Once we applied the ADF test, we continued to analyze the ARMA model proposed by Box and Jenkins [
39]. The generalized ARMA(
p,
q) model that includes both the
p-autoregressive and the
q-moving average terms is represented as follows:
where
and
are the parameters for the autoregressive and moving average models, respectively, such as
and
;
is the delay operator, and the value of its exponent indicates the order of the delay that means
;
is the constant parameter; and
is the residuals with
.
We used the Schwarz criterion (SC) developed by Schwarz [
40] that penalizes the inclusion of a greater number of parameters compared with the Akaike Information Criterion (AIC) proposed by Akaike [
41] and therefore avoids errors in the estimation of models with large numbers of parameters. For ARMA models, Koehler and Murphree [
42] confirms in an empirical study that the SC is a better criterion than AIC and validates the results of others that the AIC will overfit the data. To select the best ARMA(
p,
q), we used the model with the lowest SC. Second, we applied the GARCH(
p,
q) model proposed by Bollerslev [
43] that considers the dependence of the conditional variance (
) on the past squared residuals of the model (
) and the past values of the variance (
) for the
time series. In this context, the modeling of the conditional mean and conditional variance is governed by the following:
where
is the time delay parameter of the squared residuals;
is the time delay parameter of the past values of the variance;
,
with
and
with
are the estimated coefficients; and
represents the standardized residuals with
. To select the parameters
, we also applied the SC, which has been shown to exhibit a higher degree of accuracy in identifying the true data generating process than AIC [
44].
3.3. Nearest Neighbor Method
Fix and Hodges [
45] introduced the nearest neighbor rule as a non-parametric method for pattern classification. Later, Cover and Hart [
46] formalized mathematically the method. As a nonparametric method, in the KNN algorithm no explicit assumptions about the underlying data distribution are needed. The KNN besides a classification tool is also used as forecasting technique that considers the spatial correlation between the points of a phase space to improve short-term prediction.
Bajo-Rubio et al. [
47] apply the KNN to the foreign exchange market to indicate the potential utility not only as a tool for the prediction of the daily exchange rate but also for the rules of purchase or sales in the technical analysis. Fernández-Rodríguez et al. [
48] state that the basic idea behind these predictors is that pieces of the time series in the past might resemble pieces in the future.

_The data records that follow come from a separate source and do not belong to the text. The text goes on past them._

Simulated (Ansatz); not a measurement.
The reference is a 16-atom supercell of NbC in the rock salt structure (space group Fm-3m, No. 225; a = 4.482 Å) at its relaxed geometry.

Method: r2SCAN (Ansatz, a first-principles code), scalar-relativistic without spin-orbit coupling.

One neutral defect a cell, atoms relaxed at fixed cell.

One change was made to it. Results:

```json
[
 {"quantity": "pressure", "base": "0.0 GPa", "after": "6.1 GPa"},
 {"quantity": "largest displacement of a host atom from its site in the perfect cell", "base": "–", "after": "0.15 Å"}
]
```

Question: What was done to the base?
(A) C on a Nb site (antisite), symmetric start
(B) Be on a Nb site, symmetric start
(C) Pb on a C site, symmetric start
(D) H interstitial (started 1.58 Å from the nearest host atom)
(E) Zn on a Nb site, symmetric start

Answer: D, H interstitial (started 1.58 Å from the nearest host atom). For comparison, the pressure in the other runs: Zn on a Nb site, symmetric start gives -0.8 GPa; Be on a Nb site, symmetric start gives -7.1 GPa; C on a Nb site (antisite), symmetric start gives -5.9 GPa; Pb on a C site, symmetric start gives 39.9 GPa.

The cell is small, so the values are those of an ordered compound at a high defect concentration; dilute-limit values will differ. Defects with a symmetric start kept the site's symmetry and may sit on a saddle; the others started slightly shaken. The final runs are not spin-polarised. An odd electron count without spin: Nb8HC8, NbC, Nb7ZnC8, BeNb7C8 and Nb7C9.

The KNN algorithm used in this study can be explained following the next steps from Finkenstädt and Kuhbier [
49], and Arroyo and Maté [
50]:
- (1)
The time series considered,
, is transformed into a series of
-dimensional vectors:
where
,
with
being the number of lags and
being the delay parameter. In the KNN forecasting algorithm,
and
are pre-determined parameters.
- (2)
To simplify, we shall only consider the case of
, then the resulting time series of vectors is denoted by
, with
, which represents a vector of
consecutive observations that can be characterized as a point in
-dimensional space:
These
-dimensional vectors are often called
-histories, whereas the
-dimensional space is referred to as the phase space of time series.
- (3)
The distance between the last vector, also called focal,
and each vector in the time series
with
is computed. The distance used in this study is the sum over all dimensions of the absolute difference between the values of the cases (
and
with
) also called the Manhattan distance or city block metric.
- (4)
The vector closest to is selected and denoted by . The parameter is also pre-determined using a criteria selection, generally the with the lowest sum of squares residuals (SSRs).
- (5)
Given the
neighboring vectors
; their subsequent values,
, are averaged to obtain the forecast,
.
Thus, the KNN searches for segments with similar dynamic behavior and uses them to produce the forecast. In this sense, the future short-term evolution of the time series will then be calculated using the historical patterns. To compare the above time-series methods and select the best model, we calculated the average of the sum-of-squares residual (SSR) for the ARMA, GARCH, and KNN methods. The selected model had the lowest SSR.
5. Discussion
We compare the predictions on the short-term market liquidity of the major crypto and fiat currencies by using classical time-series models such as ARMA and GARCH and a nonparametric learning machine algorithm called the KNN approach. We find that the KNN algorithm is a better predictor of the log rate of the bid-ask spreads of crypto and fiat currencies than the ARMA and GARCH models given the nonlinearity of the market liquidity and the complexity of its market microstructure, as stated by Bouoiyour et al. [
3].
We also find that the log rates of cryptocurrencies behave differently than those of the fiat currencies in developed markets. However, the short-term prediction (KNN approach) is similar in the emerging markets with fiat currencies when using a wider prediction timespan (GARCH model). The result of the cryptocurrency’s log rates is in accordance with its more complex pattern than the fiat currencies, as mentioned in Gandal and Halaburda [
4], due to its time spatial dispersion performance derived from the KNN approach and with the absence of outliers, as noted by the kurtosis statistic.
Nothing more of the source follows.